President's speech on Iraq strategy conjures a dreamworld

WASHINGTON, D.C.--President Bush’s speech this morning at the Naval Academy is a reflection of his stubborn, narrow-vision approach to governing. More and more, what he says is devoid of reality. To listen to Bush is to enter a dreamworld.

Faced with incontrovertible facts of increasing costs ($6 billion a month), soldier deaths day after day(2,100), growing disenchantment in Congress (The Senate is demanding periodic reports on how the war is faring), the failure of the Iraqi security forces to protect the country,all signs of a coming defeat, he keeps on keeping on with pledges of total victory. He won’t set "artificial deadlines" for withdrawal. "No war has ever been won on a timetable - and neither will this one," the National Strategy for Victory in Iraq says.

"These decisions about troop levels will be driven by the conditions on the ground in Iraq and the good judgment of our commanders, not by artificial timetables set by politicians in Washington," Bush said in his followup address.

Bush's swaggering style reinforces his image and that of the country of being a bully and, worse, a loser.

"America will not run in the face of car bombers and assassins so long as I am your commander-in-chief," says Bush, the man who squirmed his way out of Vietnam duty.

Bush’s backup as always is Defense Secretary Donald Rumsfeld, who yesterday said, "The people who have been denigrating the Iraqi security forces are flat wrong," he said at a Pentagon news conference. "They've been wrong from the beginning. They're doing a darn good job, and they're doing an increasingly better job every day, every week, every month."

Much of this present--and long overdue talk of an actual strategy for Iraq began with the pre-Thanksgiving call by Representative John Murtha to begin withdrawing troops from Iraq. Murtha, a Democrat, combat veteran, and decorated Marine, got smacked down almost immediately by Republicans. First they called him a coward, and then tried to show him as muddle-headed.

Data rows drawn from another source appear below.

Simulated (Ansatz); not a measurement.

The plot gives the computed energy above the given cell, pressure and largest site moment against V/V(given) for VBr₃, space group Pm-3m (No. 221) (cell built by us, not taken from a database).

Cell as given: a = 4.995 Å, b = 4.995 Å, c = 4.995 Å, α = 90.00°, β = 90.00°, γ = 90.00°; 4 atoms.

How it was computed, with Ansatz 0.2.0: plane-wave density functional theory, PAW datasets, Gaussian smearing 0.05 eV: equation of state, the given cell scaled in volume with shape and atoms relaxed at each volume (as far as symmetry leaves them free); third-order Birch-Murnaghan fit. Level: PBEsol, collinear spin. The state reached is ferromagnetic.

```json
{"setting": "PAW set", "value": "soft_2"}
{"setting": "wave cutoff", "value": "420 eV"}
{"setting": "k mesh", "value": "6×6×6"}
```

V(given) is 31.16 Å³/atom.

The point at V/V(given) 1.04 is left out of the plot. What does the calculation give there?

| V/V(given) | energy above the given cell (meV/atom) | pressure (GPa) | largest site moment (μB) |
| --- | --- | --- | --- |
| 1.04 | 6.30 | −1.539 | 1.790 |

And then came the smacks from conservative Democrats, like Connecticut senator Joe Lieberman. In the Wall Street Journal, Lieberman argued, "I am convinced almost all of the progress in Iraq and throughout the Middle East will be lost if those forces are withdrawn faster than the Iraqi military is capable of securing the country." He added that he was disappointed by "Democrats focusing on how President Bush took America into the war in Iraq almost three years ago, and by Republicans who are more worried about whether the war will bring them down in next November's elections than they are concerned about how we continue the progress in Iraq in the months and years ahead."

As for Bush’s national victory strategy, an unclassified version of the obvious, Bush breaks down the enemy into three groups: Rejectionists, mostly Sunni Arabs, whose resistance the U.S. thinks will gradually fade. Second are the Saddamists, active members of the former regime whose power the U.S. expects to decline over time until finally the Iraqi security forces can defeat them. And finally there are the terrorists, who are tied in with al Qaeda and who must be hunted down and captured or killed.

All of this seems removed from reality, in which the U.S. can’t guarantee security and its allies in the Iraqi military are commonly viewed as U.S. puppets sent out to conduct torture. The Iraqis want the U.S. out.

Most of all, Bush himself and his strategy statement omit oil, a major reason--if not the only reason--for invading Iraq to begin with. And here the U.S. is on the verge of executing a total takeover of the once nationalized industry, turning it instead into a privatized business to be run by the big international companies--descendants of the original oil companies that colonized Iraq to begin with.